Releasing disaster funds before crises would transform humanitarian response, says WFP-IFRC joint statement
(This story is a joint statement by the IFRC and the World Food Programme, issued simultaneously as a press release in Rome, Geneva and at the COP 21 meeting in Paris.)
As the world negotiates a new climate deal, the United Nations World Food Programme (WFP) and the IFRC, together with German Red Cross (GRC), have unveiled a forecast-based approach which would transform the humanitarian system.
The new approach will release funds for disaster preparedness and response before the crisis occurs while providing the necessary funds for resilience building activities.
WFP’s Food Security Climate Resilience Facility (FoodSECuRE) will shift the humanitarian model from a reactive system to one that looks forward and saves more lives, time and money.
Both FoodSECuRE and a Red Cross project in Uganda – among a range of Red Cross-Red Crescent forecast-based financing pilot projects – have been activated in recent weeks to meet climate-related disasters, the dramatic predictions of El Niño and extreme weather.
‘Tools to respond’
An anticipatory response not only protects people’s lives; new WFP research shows it also saves money.
A 2015 FoodSECuRE analysis in Sudan and Niger shows that using a forecast-based system would lower the cost of the humanitarian response by 50 per cent.

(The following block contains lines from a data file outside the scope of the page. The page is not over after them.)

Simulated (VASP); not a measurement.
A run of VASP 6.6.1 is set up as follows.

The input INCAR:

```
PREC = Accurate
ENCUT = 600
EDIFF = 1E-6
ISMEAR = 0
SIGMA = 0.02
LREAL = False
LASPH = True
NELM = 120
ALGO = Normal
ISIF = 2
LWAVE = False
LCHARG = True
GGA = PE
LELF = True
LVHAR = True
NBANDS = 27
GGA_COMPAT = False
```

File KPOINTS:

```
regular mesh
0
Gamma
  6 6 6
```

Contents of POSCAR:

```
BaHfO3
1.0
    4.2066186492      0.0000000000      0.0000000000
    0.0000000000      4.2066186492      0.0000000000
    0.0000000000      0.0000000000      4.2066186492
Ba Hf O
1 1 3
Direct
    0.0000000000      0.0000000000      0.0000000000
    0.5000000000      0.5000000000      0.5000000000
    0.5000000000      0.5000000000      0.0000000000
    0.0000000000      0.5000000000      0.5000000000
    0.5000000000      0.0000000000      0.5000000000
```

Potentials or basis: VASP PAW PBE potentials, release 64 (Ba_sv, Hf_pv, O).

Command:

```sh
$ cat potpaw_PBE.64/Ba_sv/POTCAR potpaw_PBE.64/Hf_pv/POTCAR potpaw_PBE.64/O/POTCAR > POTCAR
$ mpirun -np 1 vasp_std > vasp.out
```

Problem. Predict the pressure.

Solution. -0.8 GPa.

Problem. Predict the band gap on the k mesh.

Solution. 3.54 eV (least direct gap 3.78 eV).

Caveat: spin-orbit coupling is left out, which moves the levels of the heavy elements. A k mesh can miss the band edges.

FoodSECuRE unlocks funds before disasters, but also ensures that funds are available between cycles of disasters, because only through reliable, multi-year funding will vulnerable people build their resilience to the effects of climate change.
“The humanitarian system is increasingly stretched financially and operationally,” said WFP Executive Director Ertharin Cousin.
“More weather disasters require responses in more places and for longer periods. We need new approaches.
“Now we have the tools to respond before a disaster hits and between recurrent disasters – it’s the only way to help lift vulnerable people out of a cycle of chronic hunger and poverty, for good.
“Turning the FoodSECuRE tool into a meaningful global facility will require mobilizing US$ 400 million.”
Drought-resistant crops
In Guatemala and Zimbabwe, funds have been released through FoodSECuRE in areas where drought risk is high due to El Niño.
Farmers have been trained to grow drought-resistant crops and to change their agricultural practices to conserve both soil and water, so that even if the harvest is bad, people will still have food on the table.
Increasing climate disasters, humanitarian needs and short-term financing mechanisms mean that new approaches are urgently required.
FoodSECuRE blends scientific forecasting mechanisms with flexible long-term financing that helps people build their resilience.
The Red Cross Red Crescent has seven operational pilot projects of this new approach around the world.
“Using state-of-the-art weather and climate forecasts, we can trigger action to prepare for disaster,” says Garry Conille, IFRC Under Secretary General.
“Now, what is needed is a comprehensive strategy to fund the development and operationalization of forecast-based finance systems at the national and international level.”
‘A real departure’
In Uganda, money was released from a GRC preparedness fund to allow the Uganda Red Cross to distribute items based on a flood forecast.
With a few days’ anticipation of rising water levels, Red Cross volunteers distributed water purification tablets and flood protection items to hundreds of vulnerable families – part of a project funded by the German Federal Ministry for Economic Cooperation and Development.
“Because of this El Niño that is battering this country, the Ugandan Government and the Uganda Red Cross were able to do some pre-emptive interventions in Uganda,” said Minister Musa Ecweru of Uganda at the recent Understanding Risk and Finance conference in Addis Ababa.
“This is a real departure from our tradition of waiting until it arrives and then we act.”
The German Federal Foreign Office’s Action Plan on Climate, coordinated by the GRC, meanwhile, centres on forecast-based financing pilots by WFP or National Societies in Bangladesh, the Dominican Republic, Haiti, Mozambique, Nepal, Peru and the Philippines.
Farai Maringi collecting fertiliser for her crop as part of the resilience programme in Mwenezi, Zimbabwe. Funds were released through the FoodSeCURE initiative based on El Niño-related drought forecasts. (Photo: Tatenda Macheka/WFP)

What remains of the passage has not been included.